I thought it was pretty clear from both the Streetview (you've handrails and other telltales) and the contours on the map I linked. It's not the Italian mountains, though, and they still separate use there.

Otherwise, you get Pontycymmer's current situation of all the characterful streets being blighted by motor traffic and the safest streets for non-motorised users being the least convenient ones at the top and bottom (although cycle collision stats look marginal, with one slight injury at a crossroads on Victoria Street and I'm not aware of the Welsh equivalent of http://road-collisions.dft.gov.uk ).
beardy wrote:... I don't think this law's going to happen soon. Could you stick to more realistic measures like improving junction layouts?

No, I will not.

Just because they may not want to deliver it, doesnt mean that we are not going to self-censor it from our lists. same goes for presumed liability, we are not going to say "The Daily Mail doesnt like it, so thats the end of that".

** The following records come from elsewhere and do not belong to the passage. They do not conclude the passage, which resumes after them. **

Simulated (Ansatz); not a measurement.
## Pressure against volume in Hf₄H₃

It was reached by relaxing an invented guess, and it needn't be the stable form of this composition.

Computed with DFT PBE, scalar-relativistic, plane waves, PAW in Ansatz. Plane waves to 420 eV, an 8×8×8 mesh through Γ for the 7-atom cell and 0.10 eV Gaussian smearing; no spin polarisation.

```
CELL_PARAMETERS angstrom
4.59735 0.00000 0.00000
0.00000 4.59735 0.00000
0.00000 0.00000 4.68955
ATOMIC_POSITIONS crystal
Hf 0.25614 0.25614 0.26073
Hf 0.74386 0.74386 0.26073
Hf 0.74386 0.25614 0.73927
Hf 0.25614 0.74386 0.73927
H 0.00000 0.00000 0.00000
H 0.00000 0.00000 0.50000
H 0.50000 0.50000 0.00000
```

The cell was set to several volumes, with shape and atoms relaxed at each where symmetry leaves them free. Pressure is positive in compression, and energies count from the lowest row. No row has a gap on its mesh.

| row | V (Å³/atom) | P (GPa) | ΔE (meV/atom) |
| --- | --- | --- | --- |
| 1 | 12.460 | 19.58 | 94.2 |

If I have to settle for peanuts like "improved" junction layouts, that will not stop me suggesting what we really should be getting. Not that I am particularly in favour of an inside filtering ban but it is an option and I also think it is a more viable and possible option than you do, there is quite widespread support for restricting cyclists' activities.
Firstly, if you can start that ball rolling, where do you think it will it stop? Cycles banned from all rural A roads? B roads too? All routes with lorry signs? All roads where off-road tracks exist, no matter how crap?

Secondly, I wasn't entirely serious and was simply reversing the argument often posted by law-change advocates against infrastructure campaigns, such as viewtopic.php?p=668185#p668185 and many others.

Re: Not all bad..

11 hours 7 min ago
pwa wrote:A car followed me at a respectful distance for over a minute on a hill with no good passing spots. A school minibus did the same a little later...
I would pull over and let the vehicles past in that situation, but I suppose there are different schools of thought. Still, glad you had such a nice ride.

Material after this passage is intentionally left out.